Oxymoron Definition in Literature

An oxymoron in literature is a symbolic language tool where two or more contrasting words are put next to each other to create a unique feeling or emotion because of this contrast.

These words might at first seem to not make any sense as they are directly opposite, but this opposition is part of the fun of using an oxymoron, to begin with! In addition, they can help reveal something else about the text we are reading through the odd use of words next to each other (known as a juxtaposition).

You can find the use of oxymorons in poetry, creative writing, persuasive pieces such as speeches, and even in everyday conversation. Anywhere where you might want to create emphasis by using contrast!

Where does the word oxymoron come from?

The first half of the word ‘Oxymoron’ comes from the Ancient Greek word ‘Oxus,’ which means ‘sharp.’ The second half is taken from the Ancient Greek Word ‘Mōros’, meaning ‘dull’ or ‘foolish.’ Taken together, we get a word that translates as ‘sharply dull,’ which is an example of an oxymoron itself! This makes it an example of an autological word!

Examples of oxymoron

Perhaps the best way to learn about oxymorons in literature is through examples. This way, the techniques and effects of this tool can be felt. Here are some examples of an oxymoron in a sentence:

  • “After the teacher had finished speaking, there was a deafening silence within the room.”
  • “The comedian was seriously funny.”
  • “Walking through the city in a busy crowd, we were alone together.”
  • “The amateur baker made a perfectly imperfect cake.”
  • “My fears grew smaller as the night went on.”
  • “All animals are equal, but some are more equal than others” – George Orwell, ‘Nineteen Eighty-Four.’
  • “Her face let out a silent scream as she watched.”

Oxymorons can also be found in everyday language, such as walking dead,’ ‘only choice,’ and ‘old news.’

What is the purpose of an oxymoron in literature?

The purpose of an oxymoron in literature will vary depending on a few factors. What is the author’s purpose? What is the text type? Is it written to entertain, persuade or explain?

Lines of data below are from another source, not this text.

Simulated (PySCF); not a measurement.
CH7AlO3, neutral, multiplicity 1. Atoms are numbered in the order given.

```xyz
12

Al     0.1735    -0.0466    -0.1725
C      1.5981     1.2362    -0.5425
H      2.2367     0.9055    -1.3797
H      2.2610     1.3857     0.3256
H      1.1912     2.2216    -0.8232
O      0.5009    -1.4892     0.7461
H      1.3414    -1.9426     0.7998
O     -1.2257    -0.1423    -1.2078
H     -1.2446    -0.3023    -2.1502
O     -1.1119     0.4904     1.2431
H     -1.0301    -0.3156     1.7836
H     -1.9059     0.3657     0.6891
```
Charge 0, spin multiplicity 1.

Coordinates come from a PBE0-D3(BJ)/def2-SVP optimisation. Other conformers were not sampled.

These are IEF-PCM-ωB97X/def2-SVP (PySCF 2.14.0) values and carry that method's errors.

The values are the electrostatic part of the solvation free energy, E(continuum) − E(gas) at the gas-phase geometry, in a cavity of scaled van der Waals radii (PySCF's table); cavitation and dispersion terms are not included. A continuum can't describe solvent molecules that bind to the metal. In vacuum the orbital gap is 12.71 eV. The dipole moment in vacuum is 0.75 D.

Here are some potential uses of an oxymoron to think about when reading texts that include them or even when getting ready to write your own:

  • To add dramatic effect. An oxymoron can be very dramatic! Poets like William Shakespeare would use this figurative device to emphasize the emotions felt by his characters. We can see this in Romeo and Juliet, where the pain and pleasure of love are described in the line ‘Parting is such sweet sorrow’. Not only does this help define love as a complex emotion, but it also feels grander and over-the-top.
  • To reveal a deeper meaning. Oxymorons can also make the reader aware of something they might not have noticed within the text. Like metaphors, oxymorons can reveal a hidden layer of significance in the story. For example, a character with a ‘sad smile’ might be trying to hide their true emotions.
  • To poke fun at something with irony. We see this frequently in persuasive texts. Here, a writer will use an oxymoron to show how silly or absurd something is. We could describe a situation as a ‘perfect farce’ to emphasize how bad it is.
  • To add a playful tone. This feature of language is naturally quite active, placing words that don’t normally mix right next to each other. This can create a fun and exciting energy within the writing.